I am trying to solve an exercise from Munkres:
Is there a continuous surjective map $f : \mathbb{R} \rightarrow \mathbb{R} ^\infty$ in the product topology? What about uniform and box topologies?
The answers I have found so far all use the idea of "gluing" some functions together. Specifically, notice that $\mathbb{R}^\infty = \cup_{n = 1} ^ \infty [-n, n] ^ n$ and we may define a continuous surjective map $f_n$ from $[n, n + 1]$ to $[-n, n] ^ n$ for each $n \in \mathbb{Z}_+$. Using some tricks I may choose the functions $f_n$ so that they agree on end points. However, what I do not understand is why the function $f$ obtained by gluing all these functions together is continuous. The pasting lemma should only work when the topological space is a finite union of closed subspaces right? Thanks in advance!
Update: It turns out that I can use local finiteness to finish the proof for product topology. However, I am stuck on proving or disproving the claim for uniform and box topogies on $\mathbb{R} ^ \infty$.

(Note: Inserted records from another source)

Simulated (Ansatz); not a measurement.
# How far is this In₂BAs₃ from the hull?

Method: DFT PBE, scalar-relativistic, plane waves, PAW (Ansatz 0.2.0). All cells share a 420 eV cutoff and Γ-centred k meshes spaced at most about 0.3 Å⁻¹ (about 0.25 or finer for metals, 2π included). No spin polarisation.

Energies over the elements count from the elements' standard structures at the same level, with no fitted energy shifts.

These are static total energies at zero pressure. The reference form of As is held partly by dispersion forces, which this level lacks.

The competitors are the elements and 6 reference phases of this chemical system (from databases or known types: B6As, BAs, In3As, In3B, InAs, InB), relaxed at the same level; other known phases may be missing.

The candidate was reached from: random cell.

Clarification $\mathbb{R} ^ \infty$ is used to denote the space of all real sequences that are eventually $0$.
Best Answer
The pasting lemma works in the particular case you mentioned. This is basically because if $\{A_i\}$ is a locally finite collection, then $\cup \overline{A_i}$ = $\overline {\cup {A_i}}$.
Therefore, for each closed $F \subseteq \mathbb{R}^\infty$, $f^{-1}(F) = \cup _n f_n^{-1}(F)$ is closed, since the collection $\{f_n ^{-1} (F) \}_n$ is locally finite.